Freeze, Arbitrage and Discounts - Part One

Understanding these three powerful tools is no passing FAD and can give you a competitive edge (first in a series)

By Richard L. Harris

Key Takeaways:

  • Freeze: Locking in a value for an asset today and having the future growth occur outside the estate.
  • Arbitrage: The difference between the rate of return of an asset and the interest rate used in calculating the cost of transfer.
  • Discounts: By transferring an interest in an existing or newly created entity that has restrictions on ownership rights, the value of the interest can be discounted compared with the value of the interests with unrestricted ownership rights.

In order to understand when and how life insurance fits into an estate plan, knowing what the attorney can do is very useful. When an estate planner goes into his or her tool kit, the devices have three common characteristics:

  1. They freeze the value of the asset so that future growth occurs outside the estate.
  2. They use arbitrage to transfer a property using an interest factor that is lower than the rate of return of the asset.
  3. They transfer an interest in an entity or property at a value lower than calculating the fraction transferred and multiplying it by the full price of the asset.

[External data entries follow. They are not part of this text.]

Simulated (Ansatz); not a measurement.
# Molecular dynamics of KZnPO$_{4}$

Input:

Often more than one of these devices are used at the same time.


Using this technique, when an asset is transferred, the value of the transferred asset at the time of the transfer is in the individual’s estate. Any change in value of the asset after the transfer happens in the hands of the recipient, not of the original owner.

Dad owns a business that is a Sub S corporation. The corporation is doing very well, and he wants to give stock worth $1 million to a trust. Dad files a Form 709 Gift Tax Return reporting the transaction to the IRS. The gift uses up $1 million of Dad’s unified credit. Dad dies. The Sub S shares in the trust are worth $2 million. When the executor prepares a Form 706 Estate Tax Return, he reports that $1 million of unified credit had been used for a gift. That $1 million is figured in when calculating the remaining credit available.

What has happened? When Dad made that gift, the value that would be used to calculate Dad’s estate when he died was $1 million. Since the value of the gift is the receivable in Dad’s estate and not the value of the stock, the $1 million increase in the value of the stock value is out of Dad’s estate. The value in Dad’s estate was frozen and could never change.


Arbitrage occurs when someone can borrow at a lower rate and invest at a higher rate. When making loans between family members, the IRS makes the rules. Section 7872 of the Internal Revenue Code is used to determine whether there is a gift involved based on the loan interest rate used. When loans are made, the IRS has monthly tables determining what the minimum interest rate needs to be on the loan to prevent it from being classified as a gift.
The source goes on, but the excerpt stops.